Queer Places:
Café Jay, W Channel Rd & Chautauqua Blvd, Los Angeles, CA 90402

Jay de Laval was a gay designer with a long career as a con-man in California. He had a reputation for tasteful decorating. He designed the interior of Villa Amanda, Lennie Newman was a boyfriend of Jay de Laval and assistant chef in his restaurant during the 1940s. De Laval was a friend of William "Bill" Caskey before Christopher Isherwood met Caskey, and also of Ben and Jo Masselink.

Jay de Laval was a friend of Denham Fouts and very much a part of the Santa Monica Canyon circle. In the mid-1940s he opened a small French restaurant, Café Jay, on the corner of Channel Road and Chautauqua in Santa Monica. Café Jay was a restaurant by the ocean, with excellent food. Jay's was a charming place-tiny, artistically decorated-and always packed. It was a favorite dining place of Greta Garbo. She came in early for dinner one night before she went to Europe, looked around, and said to Jay, "Where are all the celebrities?"

Jay had a vague reputation for being crooked. Later on, it was said that he had had to leave California to avoid arrest; this was after he had settled in Mexico. But, when you tried to find out exactly what he had done that was illegal, it seemed that he hadn’t gone much beyond running up big bills and then failing either to pay them or return the merchandise. He was also, obviously, a bit of a con man. It was easy to imagine him using his considerable charm to get money out of rich old women; his role as the Baron de Laval was probably related to this.

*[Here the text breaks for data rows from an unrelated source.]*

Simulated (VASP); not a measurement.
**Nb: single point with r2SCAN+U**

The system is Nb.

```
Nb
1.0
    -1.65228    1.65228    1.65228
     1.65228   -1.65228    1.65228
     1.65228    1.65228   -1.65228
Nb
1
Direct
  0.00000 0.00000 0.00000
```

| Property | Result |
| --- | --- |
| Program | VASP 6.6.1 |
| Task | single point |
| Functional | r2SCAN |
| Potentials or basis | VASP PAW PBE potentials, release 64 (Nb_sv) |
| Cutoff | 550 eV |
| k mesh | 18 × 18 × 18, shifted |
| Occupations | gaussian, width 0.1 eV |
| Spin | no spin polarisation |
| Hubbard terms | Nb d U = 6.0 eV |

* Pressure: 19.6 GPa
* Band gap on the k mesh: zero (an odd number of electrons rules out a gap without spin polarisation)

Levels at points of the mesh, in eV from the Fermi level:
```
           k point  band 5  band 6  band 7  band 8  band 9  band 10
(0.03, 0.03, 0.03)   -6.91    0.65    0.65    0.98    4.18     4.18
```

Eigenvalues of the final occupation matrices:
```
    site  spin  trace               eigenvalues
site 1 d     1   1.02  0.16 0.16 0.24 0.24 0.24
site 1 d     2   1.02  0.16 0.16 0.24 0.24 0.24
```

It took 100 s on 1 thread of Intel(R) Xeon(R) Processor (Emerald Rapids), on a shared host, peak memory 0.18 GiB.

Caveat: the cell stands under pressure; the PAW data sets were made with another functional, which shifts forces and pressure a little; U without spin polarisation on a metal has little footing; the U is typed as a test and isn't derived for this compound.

Jay was large and well built, though inclined to plumpness. He was very blond (maybe artificially) and he had big blue eyes. His eyes didn’t sparkle like Collier’s, they stared. Despite their seeming boldness, they revealed nothing inward. Jay was all on the surface, all smiles and gossip and camp. It was only when he laughed loudly that you got a hint of madness.

He was not only a very good cook but a marvellous host. He could take you into the kitchen and fix a meal for you both without ever losing the thread of the conversation or making you feel awkward because he was doing all the work. He was also, it seems, a marvellous seducer. Christopher Isherwood knew of this only at second hand, of course; he wouldn’t have dreamt of going to bed with Jay and Jay certainly didn’t want it. But the testimony of half a dozen boys who had had sex with Jay and then talked about it to Christopher was quite impressive. Most of them had been literally seduced––they hadn’t wanted to do it but Jay had made them like doing it. “It was crazy,” one of them told Christopher; and another said, “He made me feel beautiful.” Jay himself, when congratulated by Christopher on his conquests, said modestly, “It’s quite simple––you just have to start doing all kinds of things to them, all at once, before they realize what’s going on.”

Jay de Laval opened another restaurant in the Virgin Islands, and in 1950 he was briefly in charge of the Mocambo in Los Angeles. Eventually he left California, settled in Mexico, and opened a grand restaurant in Mexico City in the early 1950s. There he also planned interiors with the Mexican designer Arturo Pani, and advised airlines on food, creating a menu for Mexico Air Lines and crockery for Air France. He divided his time between Mexico City and a condominium in Acapulco.

Mexico City attracted international gay visitors between the 1940s and 1960s, with its cultural life, low cost of living, the intelligentsia’s leftist orientation, and the city’s architectural beauty. Some international visitors settled permanently. Foreign homosexuals found opportunities in couture and design, including milliner Henri de Châtillon, furniture designer Emmett Morley Webb and restaurateur and designer Jay de Laval. Earl Sennett, an instructor at Mexico City College in the 1940s and 1950s, directed the Mexico City Players, a theatrical troupe that included political dissidents like John T. Herrmann.

Modern style represented the values and stability to which the middle class aspired, and offered clean lines and high-quality natural finishes. Gay interior designers such as Arturo Pani (with Jay de Laval) and Webb were also in great demand among the gay elite. Posh gays competed to outdo each other in their homes’ expressions of originality, taste and elegance. Composer Gabriel Ruiz and physician Elías Nandino constantly re-upholstered and reappointed their homes, fighting over the best tradesmen and decorators; Nandino’s one-upmanship went so far as to use fishbowls – with live fish – as lampshades.